When Michael Mukasey announced in 2008 no one would be charged for politicizing DOJ, I had this to say.
Understand: Mukasey has turned into a terrible shill for the Administration. But it has been clear for over a year that the Administration would escape criminal charges for having committed massive violations of the Hatch Act. But that has more to do with the Hatch Act than with Michael Mukasey. Even a Democratic AG would have a hard time charging this stuff, given the stated penalties for civil Hatch Act violations.
The Hatch Act gives citizens no real recourse for the politicization of our government. And the loyal Bushies know this. After all, by all appearances, they’re still committing Hatch Act violations.

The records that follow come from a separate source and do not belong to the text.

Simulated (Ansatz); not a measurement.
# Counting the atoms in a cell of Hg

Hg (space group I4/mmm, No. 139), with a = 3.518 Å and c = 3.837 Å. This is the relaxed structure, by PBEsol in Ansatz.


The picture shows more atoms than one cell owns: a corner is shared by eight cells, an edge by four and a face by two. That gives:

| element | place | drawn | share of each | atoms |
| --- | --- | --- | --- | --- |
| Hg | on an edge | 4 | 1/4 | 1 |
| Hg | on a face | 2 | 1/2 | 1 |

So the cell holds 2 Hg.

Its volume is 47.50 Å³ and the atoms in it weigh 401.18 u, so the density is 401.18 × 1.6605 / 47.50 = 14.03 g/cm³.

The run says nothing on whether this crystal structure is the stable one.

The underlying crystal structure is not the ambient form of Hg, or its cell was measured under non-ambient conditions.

And when Karl Rove resigned in 2007, I noted that it would make the ongoing Office of Special Counsel investigation into Hatch Act violations meaningless. And for good measure, here’s where I predicted that investigation would last into the next decade.
Welcome to the next decade, when we finally get the report telling us what we knew back in 2007 when this investigation started, that Rove politicized the government.
Note that footnote 3 of the report says what these reports almost always say (the one exception was Lurita Doan), that since everyone who violated the Hatch Act has moved on now, they cannot be punished for doing so.
Because all of the officials who were involved in Hatch Act violations described in this report are no longer employed by the federal government, OSC cannot bring disciplinary actions against these employees.
As I said last decade, no one will be held accountable for the abuses described in the report. So forgive me for being underwhelmed by the release of the report that does no more than catalog what we already knew.
The report shows that under Bush, agency heads required agency political appointees to attend briefings at which they’d get an overview (40-60% of the content) of the Republican prospects for the next election.It described how these briefings explained the importance of the Republican 72-hour plan to get out turnout. And it described how at least some agencies tracked the participation of employees in GOTV activities.
One Special Assistant to the Chief of Staff at the Peace Corps testified that she maintained a spreadsheet showing the agency’s political appointees and when and where they were deploying to be campaign volunteers. The witness explained that OPA wanted to know the level of participation by political appointees as a group, and that she believed OPA expected all appointees to volunteer. She also understood that supervisors were expected to permit political appointees to take leave so they could “go off and do 72-hour campaigns.”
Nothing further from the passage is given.